Party for one
dancing alone to your favorite songs, a glass of wine and vape in hand, in your favorite underwear, just feeling yourself
I started partying alone recently.
My recent breakup with my best friend has left me alone in the dancing scene, but thankfully I volunteer at raves making sure that no matter what I’m never alone. If I wanna go dancing, there’s always someone willing to go with me. I call DJs by their first names, and they thank me for dancing so hard to their sets, sometimes behind the DJs themselves to bring the vibe of the room up.
But I also started partying alone in my apartment, turning the volume up on my speaker, drinking three-quarters of a bottle of wine, and vaping my way through some of my favorite techno songs I never hear in clubs because they only give us original music.
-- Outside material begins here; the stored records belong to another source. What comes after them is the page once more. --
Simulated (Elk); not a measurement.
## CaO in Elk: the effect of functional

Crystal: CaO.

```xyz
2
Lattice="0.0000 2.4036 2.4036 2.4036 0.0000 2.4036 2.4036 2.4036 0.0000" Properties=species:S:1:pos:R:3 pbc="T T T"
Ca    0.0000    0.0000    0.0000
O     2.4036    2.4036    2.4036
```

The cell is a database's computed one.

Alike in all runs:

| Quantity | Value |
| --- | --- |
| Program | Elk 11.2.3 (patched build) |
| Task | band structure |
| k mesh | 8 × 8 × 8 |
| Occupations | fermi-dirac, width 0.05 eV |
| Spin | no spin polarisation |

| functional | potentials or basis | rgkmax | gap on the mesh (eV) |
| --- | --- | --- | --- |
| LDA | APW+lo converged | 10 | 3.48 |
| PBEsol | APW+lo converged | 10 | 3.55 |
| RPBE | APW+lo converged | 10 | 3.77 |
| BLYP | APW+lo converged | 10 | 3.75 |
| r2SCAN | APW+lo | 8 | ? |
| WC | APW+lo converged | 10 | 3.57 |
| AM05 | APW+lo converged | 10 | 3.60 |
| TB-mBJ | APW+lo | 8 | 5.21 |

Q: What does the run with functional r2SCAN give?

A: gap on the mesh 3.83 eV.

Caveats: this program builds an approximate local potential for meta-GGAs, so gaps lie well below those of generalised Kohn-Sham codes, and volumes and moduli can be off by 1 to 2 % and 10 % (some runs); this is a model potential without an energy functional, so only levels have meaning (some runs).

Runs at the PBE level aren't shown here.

There’s nothing more liberating than putting on your favorite pair of lace underwear, and dancing like nobody’s watching (because no one is) with a glass of your favorite alcohol, letting Spotify (the devil) choose the songs for you on your recommended playlists listened.
There’s a sense of freedom to twerking alone, getting on the floor and dancing sexually, screaming lyrics to The Dare at full volume, vaping, and smoking cigarettes in your empty apartment.
I suffer from severe mental illnesses including long-term depression, severe PTSD, and long-term anxiety amongst others. I don’t feel good on most days but I force myself to wake up every morning to feel like each day is going to get better. And when I’m alone because my friend I was supposed to spend the night with cancels on our plans, instead of letting the bottle of wine I bought simmer in the fridge for another night, I started drinking it, and made a party for one.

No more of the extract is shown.